This entire sub-thread started when someone suggested that a JCL/Tracy split at the 2 was something "you can't argue." I'm not arguing for the sake of argument, I'm arguing because I vehemently disagreed with someone's take.
I'm glad there are some people who can objectively enjoy a lively disagreement and all of the light-hearted jabs that come with it.
Do I really telegraph it that much? Second year law-student.
The initial poster's take with which you vehemently disagree was in a sentence which contained the two words "right now". The poster was not arguing that Abrams should be the starting 2 the rest of the year; he was saying that based on TA's shooting so well and JCL's shaky performances, you can't argue with the way things have transpired to date -- Abrams logging a lot of minutes at the 2. The argument needn't have devolved into whether TA's shooting percentage will revert back to the mean, whether Abrams has or hasn't improved his shooting from practicing it in extended downtime, whether Ray Rice did or didn't improve his percentage and why or why not, etc.
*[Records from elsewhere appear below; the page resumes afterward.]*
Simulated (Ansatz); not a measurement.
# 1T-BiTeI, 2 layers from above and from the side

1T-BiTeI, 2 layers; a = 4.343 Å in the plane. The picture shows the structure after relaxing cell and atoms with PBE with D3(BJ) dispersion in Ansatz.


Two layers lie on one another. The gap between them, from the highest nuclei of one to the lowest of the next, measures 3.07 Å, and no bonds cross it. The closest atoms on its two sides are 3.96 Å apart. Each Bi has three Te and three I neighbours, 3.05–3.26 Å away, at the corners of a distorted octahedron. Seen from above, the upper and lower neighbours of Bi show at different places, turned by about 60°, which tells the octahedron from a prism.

You might have responded to the original poster that yes, TA's shooting well now but in your opinion he'll get increasingly more difficult looks and the percentage will likely go down, and that JCL is therefore the guy who should be our starting 2. But you said "I can", then created a different argument. The next guy's unfortunate "obviously mediocre" post wouldn't have been made to set you off on what, in my opinion, was a series of well-stated arguments on your part that unfortunately and unnecessarily each ended with snark. The response to the "obviously mediocre" poster could have been to clarify the discussion but the "go read a book" add-on got the snark show going until 3 or 4 pages later, when most posters were able to identify (and pretty much agree with) your actual position.
That's my take on today's digression anyway. Congrats on being in your 2nd year, exactly 40 years after my 2nd year there. You're halfway home. Don't take the following as a lecture; you may in fact already know this just as well as I do. You will find when you get out that, no matter how much you're tempted to drop snark, sarcasm, etc. into written legal arguments, you will be much better-served by training yourself to avoid doing so. I'd posit that our forum might be a good place to start, but that's obviously your call. Maybe develop a rule that you take one unwarranted dig for free, and don't respond with your own until the same guy does it a second time?